A few days later, joined by Jamie and another friend, I rode the final few miles to the end of Asia. On a small island to the South of Sentosa Island (itself a small island South of the main Singapore island) we found a sign marking the “Southern Most Point of Continental Asia” and the end of the second leg of my journey. Almost exactly a year after leaving the familiar village of Bowerchalke in South-West England, I had achieved the second of my “Four Corners”. We pulled some cold beers out of a bag and sat facing the water. My odometer read 13,470 miles and the entire expanse of Asia lay behind me, to the North. We finished our drinks and turned to face that expanse. My jubilation was quietly drowned. I was quietly daunted.

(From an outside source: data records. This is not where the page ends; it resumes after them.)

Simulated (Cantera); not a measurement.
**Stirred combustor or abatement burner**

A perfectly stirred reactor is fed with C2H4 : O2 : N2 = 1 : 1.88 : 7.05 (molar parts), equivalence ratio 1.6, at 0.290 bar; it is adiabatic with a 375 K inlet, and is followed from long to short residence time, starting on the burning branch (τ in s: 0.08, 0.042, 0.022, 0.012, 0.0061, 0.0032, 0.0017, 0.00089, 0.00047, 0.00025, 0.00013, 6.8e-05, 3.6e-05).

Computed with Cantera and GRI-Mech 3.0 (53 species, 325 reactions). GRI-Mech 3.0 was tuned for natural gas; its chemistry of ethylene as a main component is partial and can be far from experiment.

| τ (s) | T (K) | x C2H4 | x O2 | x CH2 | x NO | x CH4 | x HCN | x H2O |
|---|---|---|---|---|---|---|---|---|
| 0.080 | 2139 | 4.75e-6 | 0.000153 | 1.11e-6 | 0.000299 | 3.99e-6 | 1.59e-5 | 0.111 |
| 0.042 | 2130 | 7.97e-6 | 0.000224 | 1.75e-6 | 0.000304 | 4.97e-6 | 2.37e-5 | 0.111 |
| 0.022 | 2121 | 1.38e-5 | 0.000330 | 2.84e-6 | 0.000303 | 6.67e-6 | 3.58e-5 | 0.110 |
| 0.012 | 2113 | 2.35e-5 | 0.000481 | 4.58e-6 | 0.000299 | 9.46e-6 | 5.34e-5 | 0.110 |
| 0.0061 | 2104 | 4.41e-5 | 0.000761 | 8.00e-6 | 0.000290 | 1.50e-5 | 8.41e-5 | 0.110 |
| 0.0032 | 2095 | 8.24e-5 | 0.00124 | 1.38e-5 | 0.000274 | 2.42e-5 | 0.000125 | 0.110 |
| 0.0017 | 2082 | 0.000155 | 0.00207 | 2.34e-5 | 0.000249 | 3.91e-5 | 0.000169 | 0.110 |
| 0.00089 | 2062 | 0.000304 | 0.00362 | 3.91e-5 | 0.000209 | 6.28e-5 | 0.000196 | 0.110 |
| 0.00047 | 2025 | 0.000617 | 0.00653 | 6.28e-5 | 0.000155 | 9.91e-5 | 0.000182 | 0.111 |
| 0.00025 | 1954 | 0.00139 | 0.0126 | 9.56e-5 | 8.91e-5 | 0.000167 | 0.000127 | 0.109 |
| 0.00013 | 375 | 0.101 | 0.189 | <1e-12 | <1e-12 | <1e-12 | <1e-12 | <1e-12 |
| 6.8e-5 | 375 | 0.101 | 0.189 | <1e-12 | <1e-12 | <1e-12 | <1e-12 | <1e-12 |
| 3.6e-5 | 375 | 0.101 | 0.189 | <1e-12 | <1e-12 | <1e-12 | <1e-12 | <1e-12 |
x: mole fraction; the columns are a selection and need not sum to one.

Our last day held the tournament final (unfortunately rained off) and the one-sided 3rd place playoff. The victorious Royal Pahang team consisted of the crown prince, his two sons (on holiday from English boarding schools) and a one-man team called Carlos. After the game, the prince’s private secretary (who had exuberantly sycophanticised on the Tannoy system all afternoon) informed us that “the Boss plays with Prince Charles” before introducing us. The man-who-will-be-king gave a few curt grunts of acknowledgement while one of his comically-shaped goons crouched beside him waving flies off a plate of satay chicken. Malaysia has nine hereditary regional sultans who share the national throne on a 45-year rotation and this small, incommunicative man will rise to a five-year stint of power in 20 years.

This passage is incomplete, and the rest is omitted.